On August 3, 2016, Delaware Trust Company, as trustee for the EFIH first lien notes, filed a petition for certiorari with the United States Supreme Court, asking the Court to review the Energy Future Holding debtors’ settlement with the EFIH first lien noteholders. The Trustee challenges the Third Circuit’s holding in In re Energy Future Holdings Corp. that pre-plan settlements are not subject to the same equal treatment rules as plans of reorganization, and that settlement offers that would give creditors different economic value in exchange for their claims do not necessarily treat them unequally.

The Trustee’s petition follows the United States Supreme Court’s grant of certiorari in Czyzewski v. Jevic Holding Corp., also on appeal from the Third Circuit, where the Court agreed to review the propriety of structured dismissals that deviate from the absolute priority rule. The grant of certiorari in Jevic, and the potential grant of certiorari in EFH, makes the next term of the United States Supreme Court one to watch, as the Court will tackle bankruptcy courts’ powers to approve settlements (and distributions of proceeds of such settlements) outside of a plan of reorganization that do not comply with the Bankruptcy Code’s provisions governing treatment of a creditor class under a plan – namely, the priority scheme set forth in the Bankruptcy Code, and potentially also the Bankruptcy Code’s equal treatment rule under section 1123(a)(4) of the Bankruptcy Code.

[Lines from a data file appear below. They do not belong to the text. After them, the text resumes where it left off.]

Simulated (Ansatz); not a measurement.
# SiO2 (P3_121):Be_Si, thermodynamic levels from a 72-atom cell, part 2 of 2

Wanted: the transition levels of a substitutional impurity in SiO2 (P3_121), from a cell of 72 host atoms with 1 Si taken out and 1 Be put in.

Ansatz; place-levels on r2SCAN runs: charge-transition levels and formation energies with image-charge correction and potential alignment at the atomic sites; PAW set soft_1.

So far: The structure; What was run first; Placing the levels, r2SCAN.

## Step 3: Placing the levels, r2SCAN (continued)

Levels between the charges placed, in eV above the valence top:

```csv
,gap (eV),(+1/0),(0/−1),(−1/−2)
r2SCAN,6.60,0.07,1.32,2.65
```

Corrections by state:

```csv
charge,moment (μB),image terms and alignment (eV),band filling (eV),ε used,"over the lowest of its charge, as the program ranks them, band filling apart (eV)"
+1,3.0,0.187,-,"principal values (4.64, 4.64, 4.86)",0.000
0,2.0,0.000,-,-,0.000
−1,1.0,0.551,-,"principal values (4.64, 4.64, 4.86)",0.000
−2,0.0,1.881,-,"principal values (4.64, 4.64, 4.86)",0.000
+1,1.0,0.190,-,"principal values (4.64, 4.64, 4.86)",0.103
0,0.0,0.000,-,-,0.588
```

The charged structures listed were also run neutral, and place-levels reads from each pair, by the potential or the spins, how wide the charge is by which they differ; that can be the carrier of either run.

We have previously analyzed the Third Circuit’s decision in EFH and the background to that dispute in our post, Third Circuit Adopts Nuanced View of “Equal Treatment” in Context of Pre-Plan Settlement Offers. As a refresher, the settlement at issue was offered to EFIH first lien noteholders at the beginning of the EFH chapter 11 case and provided some noteholders a greater recovery on the total potential value of their disputed make-whole claims. The Third Circuit found that although similarly situated creditors are entitled to equal treatment under section 1123(a)(4) of the Bankruptcy Code, the plain language of the provision applies only to a plan of reorganization, and not to pre-confirmation settlements. The Third Circuit went on to rule that a settlement can treat similarly situated creditors differently if the debtor presents a specific and credible ground for doing so. In reaching this conclusion, the Third Circuit relied on its decision in Jevic, where the Third Circuit held that settlements reached through a structured dismissal need not comply with the absolutely priority rule if the debtor can present specific and credible grounds to justify the deviation from the absolute priority rule. In so ruling, the Third Circuit rejected the Fifth Circuit’s per se rule that pre-plan settlements must satisfy the absolute priority rule and adopted the Second Circuit’s more flexible approach.

In its petition for certiorari, the Trustee argues that pre-plan settlements, like the one at issue in EFH, may lock in the terms of a debt restructuring prior to consideration of a chapter 11 plan, and run the risk of undermining the substantive and procedural protections of chapter 11. The Trustee asks the Court to grant the petition alongside Jevic because (i) the equal treatment rule is intertwined with the absolute priority rule at issue in Jevic and (ii) EFH involves a pre-plan settlement, in contrast to the structured dismissal in Jevic, and therefore the Court will be in a position to consider all dimensions of how settlements can be used outside of a plan of reorganization. In the alternative, the Trustee asks the Court to hold the petition pending the disposition of Jevic.

A Supreme Court decision in EFH, like Jevic, has the potential to impact negotiations between creditors and the debtor in large chapter 11 cases. On one side of these cases is the need for flexibility in entering into settlements and compromising claims that can affect the nature and extent of the bankruptcy estate. On the other side is the concern over collusion between debtors and certain creditors and the fair treatment of creditors in pre-plan settlements. We will continue to monitor the case docket and the briefing on the petition (the response is due September 1), and will update our readers on whether the Supreme Court agrees to review EFH alongside Jevic.